Makers of Melbourne

Welcome to Makers Of Melbourne – the ‘go to’ guide for our technically integrated age.

Makers Of Melbourne has been created to consume and assimilate Melbourne culture. We're male focussed, but not male specific, sorting through the dross to weed out the creative stars, standout events and stylish folk that make this city unique. 

MOM aims to embrace all facets of what makes this city a creative hub. Our aim is to inform without condescending – to keep you abreast of what’s going on without regurgitating Press Releases & to seek out this city’s sub cultures to give our readers the inside scoop on what’s REALLY happening with the people who make Melbourne Melbourne.

Interview: Matt Bebe, Mornington Peninsula Brewery

“We use the right malt and the right hops and ensure time in the tank. We do the best for the beer that we can, to ensure the best taste that we can.”

-       Matt Bebe

Mad business ideas and 3am drinking sessions are surely something of an Australian tradition. How often those ideas get off the ground in the cold, aching light of a morning-after? Well, at least once, if founder of the Mornington Peninsula Brewery’s Matt Bebe is any indication.

In the midst of Good Beer Week, Makers catches up with Matt on his home turf at Mornington Peninsula Brewery’s (MPB) headquarters in Mornington.
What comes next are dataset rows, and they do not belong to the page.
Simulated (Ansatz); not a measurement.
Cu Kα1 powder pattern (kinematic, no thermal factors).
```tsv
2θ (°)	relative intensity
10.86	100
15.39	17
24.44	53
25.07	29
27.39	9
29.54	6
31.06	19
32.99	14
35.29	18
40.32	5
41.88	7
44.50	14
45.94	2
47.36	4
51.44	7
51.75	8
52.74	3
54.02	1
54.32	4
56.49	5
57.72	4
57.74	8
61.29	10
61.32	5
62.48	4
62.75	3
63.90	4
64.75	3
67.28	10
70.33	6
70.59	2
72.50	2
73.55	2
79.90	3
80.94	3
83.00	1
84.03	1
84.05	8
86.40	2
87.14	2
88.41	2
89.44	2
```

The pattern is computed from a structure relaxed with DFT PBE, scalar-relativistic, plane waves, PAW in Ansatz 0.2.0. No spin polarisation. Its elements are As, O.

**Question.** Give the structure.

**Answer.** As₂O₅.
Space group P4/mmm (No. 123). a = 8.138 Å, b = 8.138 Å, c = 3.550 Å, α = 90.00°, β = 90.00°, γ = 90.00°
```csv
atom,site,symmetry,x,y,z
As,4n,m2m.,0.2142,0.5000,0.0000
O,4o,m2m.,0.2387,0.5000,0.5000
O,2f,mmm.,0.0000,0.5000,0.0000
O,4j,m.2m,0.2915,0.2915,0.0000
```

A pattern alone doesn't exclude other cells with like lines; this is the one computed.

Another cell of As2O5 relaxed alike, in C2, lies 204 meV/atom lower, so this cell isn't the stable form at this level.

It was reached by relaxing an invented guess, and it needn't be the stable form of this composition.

We sit in his office, an entirely unglamorous space that is befitting in some ways of the brewery’s location – forget the verdant green fields of nearby Red Hill, MPB makes its home in an industrial estate tucked behind a busy main road.

There is good reason for this: the MPB is a proper, working craft brewery with all the deliveries, heft, packaging requirements and machinery this entails. Not only are the various in-house labels conceptualised by in-house head brewer, Andrew Gow, they are also brewed on site behind the bar in the brew house that takes up the rear of the allotment.

As for those madcap beginnings…

Matt: “My next door neighbour and I are both mad Hawthorn supporters so when they won grand final in 2008 we hooked up while I was looking for someone to drink with. In the wee hours of the morning we came up with the idea that the Mornington Peninsula needed another brewery. The next day he went to Glenferrie to celebrate with the Hawks and I stayed home and wrote up a business plan.”

Six years later and the MPB has made its mark on both the national and international beer scenes: its Imperial Stout and Brown Ale received gold medals at the International Beer Awards last year, with plenty of other accolades along the way.

Having just ticked over 300,000 litres of production, MPB is only the second craft brewery in Australia to have its own canning line and has only this week hosted an event with the chief brewer from Stillwater Brewery, known as one of America’s best. A coup for any Aussie craft operation.

Matt: “We just have a real passion for beer. I was in Italy recently and it was amazing to see how they used different products in different ways – in Sicily a brewer blended a locally available red wine with a dark beer and it allowed that cherry flavour to really come out. That’s where the artisan side of beer is heading and where we are also interested in taking it. It’s a more creative approach.

Lunch approaches and we call time on our chat, but not before Matt gives me a little guided tour of the brewery and bar (“the place is packed on Thursday, Friday and Saturday nights”) and explains how the taking on of a second industrial site will leave more room for the currently modest outdoor beer garden.

He leaves me with a mixed six-pack of his brews, including the beautifully bitter Indian Pale Ale, an English-style brown ale with chewy chocolate and toffee notes, and a very savoury Witbier made with coriander, cumin and orange peel.

Matt: “A lot of the challenge of craft brewing is in convincing people who are so used to drinking a major beer to try something different. For instance we do a collaboration with Common Folk coffee roasters around the corner to do a coffee-infused beer to understand that coffee and beer can match. The reality of beer is that it is a beverage with much broader appeal than is commonly understood.”

So beer instead of a latte for breakfast? I know at least a couple of blokes who would drink to that.